30th oct

In summary, to comprehensively understand police shootings, we can analyze victim demographics, map incident locations, study temporal trends, assess police training and policies, gather community perspectives, and conduct legal and policy analysis. These dimensions provide a holistic view of the complex factors contributing to this issue. Beyond age, we can delve into the demographics of the victims, including gender, ethnicity, and socioeconomic factors. This can help us identify disparities and potential biases in police shootings

27th

Today, I delved into the relationship between indicators of mental health issues and race in cases of police shootings. We’re utilizing a tool called facet grids in the R programming language to explore this connection. Our primary objective is to uncover any patterns or correlations that can provide insights into the complex interplay between mental health and interactions with the police.

The visual representations we generated offer a detailed perspective on how mental health and race may intersect within the context of police shootings. We will examine these visual grids closely and discuss the implications of our findings. These discoveries have the potential to inform public discussions and even influence policies concerning the handling of mental health issues during encounters with law enforcement. Join us as we navigate through these visual insights and engage in a dialogue about their significance.

25th

K-means: This method groups data into ‘k’ number of clusters by reducing the distance between data points and the center of their assigned cluster. The ‘means’ in the name refers to averaging the data points to find the center of the cluster. It’s good for spherical-shaped clusters.

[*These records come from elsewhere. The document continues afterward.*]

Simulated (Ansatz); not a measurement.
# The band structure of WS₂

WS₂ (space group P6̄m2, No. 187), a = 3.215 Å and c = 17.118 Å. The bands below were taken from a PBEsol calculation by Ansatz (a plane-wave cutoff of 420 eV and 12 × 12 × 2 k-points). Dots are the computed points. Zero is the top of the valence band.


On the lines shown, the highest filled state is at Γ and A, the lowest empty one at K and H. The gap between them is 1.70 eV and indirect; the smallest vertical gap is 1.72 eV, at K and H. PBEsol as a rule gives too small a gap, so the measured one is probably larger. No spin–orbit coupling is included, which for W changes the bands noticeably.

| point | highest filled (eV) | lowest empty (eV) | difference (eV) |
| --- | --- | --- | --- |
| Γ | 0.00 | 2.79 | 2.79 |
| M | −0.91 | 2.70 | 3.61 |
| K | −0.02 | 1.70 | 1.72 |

K-medoids: Similar to K-means, but instead of using the mean, it uses actual data points as the center of the cluster, known as medoids. This method is more robust to noise and outliers compared to K-means because medoids are less influenced by extreme values.

23rd oct

I began closely examining the data and searching for correlations between various factors. By using numerical statistics, I generated preliminary hypotheses about how certain elements such as signs of mental illness, threat levels, and attempts to flee might influence the outcomes of police interactions. These initial ideas serve as a foundation for conducting more in-depth analyses in the upcoming weeks.

It’s akin to constructing a roadmap to comprehend the intricate relationships among different aspects of these incidents. As we uncover more connections and patterns, it aids us in assembling a clearer picture of the dynamics at play in police encounters. The overarching goal is to explore and make sense of the data, allowing us to gain deeper insights into the factors that shape the outcomes of these situations.

on shooting 20th oct

As its clear there are casualities in the age group of teens, it’s true that half of the individuals fatally shot by the police are White, there’s a significant disparity in the rate at which Black Americans and Hispanic Americans are shot. Black Americans make up approximately 14 percent of the U.S. population but experience police shootings at a rate more than double that of White Americans. Similarly, Hispanic Americans also face a disproportionate rate of police shootings.It requires further study to get a clear picture

16th linear regression

This week, our focus was on logistic regression, a statistical method used for analyzing the relationships between variables, particularly when the outcome of interest is binary or categorical. In other words, we were looking at situations where we want to predict whether something will happen or not, based on various factors.

During our discussions, we likely covered the fundamentals of logistic regression, including the logistic function that transforms linear combinations of variables into probabilities. This technique is commonly used in predictive modeling when dealing with outcomes like “yes” or “no,” “success” or “failure,” or “positive” or “negative.”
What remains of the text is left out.